IEA warns that trade tensions are complicating oil demand projections

The International Energy Agency (IEA) has recently revised its global oil demand growth forecast for 2025 due to worsening macroeconomic conditions caused by escalating trade tensions. In its latest Oil Market Report (OMR), the IEA predicts that oil demand will increase by 1.03mn b/d to 103.91mn b/d in 2025, down from its previous projection of a 1.10mn b/d rise. Recent data on oil demand has been disappointing, leading the IEA to reduce its growth estimates for the final quarter of 2024 and the initial months of 2025.
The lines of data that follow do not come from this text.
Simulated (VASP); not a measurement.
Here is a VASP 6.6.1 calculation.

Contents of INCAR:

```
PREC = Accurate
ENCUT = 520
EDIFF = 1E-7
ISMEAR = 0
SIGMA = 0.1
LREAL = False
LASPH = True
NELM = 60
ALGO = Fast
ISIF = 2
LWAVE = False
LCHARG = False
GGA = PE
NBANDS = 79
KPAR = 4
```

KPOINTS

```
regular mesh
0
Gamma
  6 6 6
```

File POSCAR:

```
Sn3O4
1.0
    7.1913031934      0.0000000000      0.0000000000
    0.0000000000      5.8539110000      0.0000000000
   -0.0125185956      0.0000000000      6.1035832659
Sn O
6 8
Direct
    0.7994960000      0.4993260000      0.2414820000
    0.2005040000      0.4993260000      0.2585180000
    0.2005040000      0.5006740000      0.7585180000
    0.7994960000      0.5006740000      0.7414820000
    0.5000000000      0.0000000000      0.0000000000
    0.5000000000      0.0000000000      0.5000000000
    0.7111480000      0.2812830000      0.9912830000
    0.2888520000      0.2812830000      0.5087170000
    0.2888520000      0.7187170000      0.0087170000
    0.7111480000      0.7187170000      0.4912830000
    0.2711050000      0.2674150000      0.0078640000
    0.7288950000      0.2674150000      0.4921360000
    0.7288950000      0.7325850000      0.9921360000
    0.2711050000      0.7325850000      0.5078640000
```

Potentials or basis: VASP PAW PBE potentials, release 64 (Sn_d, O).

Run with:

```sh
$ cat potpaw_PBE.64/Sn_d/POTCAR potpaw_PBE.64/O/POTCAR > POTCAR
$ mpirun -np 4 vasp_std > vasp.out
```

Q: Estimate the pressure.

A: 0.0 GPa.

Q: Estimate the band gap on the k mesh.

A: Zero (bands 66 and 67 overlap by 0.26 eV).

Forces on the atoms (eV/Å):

Following the imposition of tariffs by US President Donald Trump on Chinese, Mexican, and Canadian goods, as well as steel and aluminum imports, several countries retaliated with tariffs on US imports. This has heightened the risk of a full-scale trade war. The IEA expressed concerns about the impact of US tariffs on Canada and Mexico, which accounted for approximately 70% of US crude oil imports last year. However, the full repercussions of these trade policies on the broader oil market are still uncertain, given the ongoing negotiations and unclear scope of tariffs.

Despite the trade tensions, the IEA expects slight growth in US oil demand this year, projecting a consumption increase of 90,000 b/d to 20.40mn b/d, up from its previous estimate of a 70,000 b/d rise. The downward revisions to the global oil demand forecast were primarily driven by lower growth expectations in India and South Korea. Additionally, the agency mentioned that despite the recent US sanctions on Russia and Iran, there has been limited disruption to loadings, although some buyers have reduced their purchases.

According to the IEA’s latest projections, global oil supply is anticipated to surpass demand by 600,000 b/d in 2025, compared to the previous estimate of 450,000 b/d. This surplus could further increase to 1mn b/d if OPEC+ members continue to boost production beyond April. Earlier in the month, eight OPEC+ alliance members agreed to a plan to gradually unwind voluntary production cuts of 2.2mn b/d over an 18-month period starting in April.

The IEA’s report highlights the potential consequences of the ongoing trade tensions, noting that geopolitical factors and policy decisions could significantly impact the oil market in the coming years. As uncertainties persist regarding the extent of trade conflicts and production decisions by major oil-producing nations, the IEA remains vigilant in monitoring the global oil market dynamics to provide accurate and timely assessments.